I suspect the FAA would allow your logged SIC time conducted under the foreign equivalent of a 135/121 OPSPEC.

However...just because your employer requires a second pilot does NOT mean that is an OPSPEC or equivalent foreign requirement, even if the employer is a government agency.

I think the determining factor would be the written document which required the second pilot. If it was an internal policy, memo, or procedure with no oversight or certification from your country's FAA-equivalent organization than it would probably not rise to the level of an OPSPEC requirement.

If the document is your country's equivalent of an OPSPEC, and is approved by your FAA-equivalent organization then you are probably legal.

If you happened to work FOR your FAA-equivalent agency, then you could probably claim that any such written policy had the force of regulation.

I'm just guessing how the FAA would approach it.

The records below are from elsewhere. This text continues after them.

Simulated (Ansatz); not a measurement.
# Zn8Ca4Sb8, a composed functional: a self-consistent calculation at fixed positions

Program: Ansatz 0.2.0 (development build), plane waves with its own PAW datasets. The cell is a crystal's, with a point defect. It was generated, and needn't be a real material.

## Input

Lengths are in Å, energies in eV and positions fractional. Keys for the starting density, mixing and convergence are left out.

US employers on the other hand might flat-out refuse to allow SIC time in a one-pilot airplane unless it was acquired at a US 135 or 121 operator. They don't have the resources or inclination to research the details of such a claim. I would be careful with this...if there is any suspicion that you are claiming bogus foreign flight time, they will show you the door. Logged SIC in a King Air is certainly going to make them ask the question.

There is an FAA provision to acquire time as "SIC performing the duties of PIC under the supervision of a PIC". This is logged as SIC time and is only used for one specific purpose: the ATP rating. See FAR 61.159.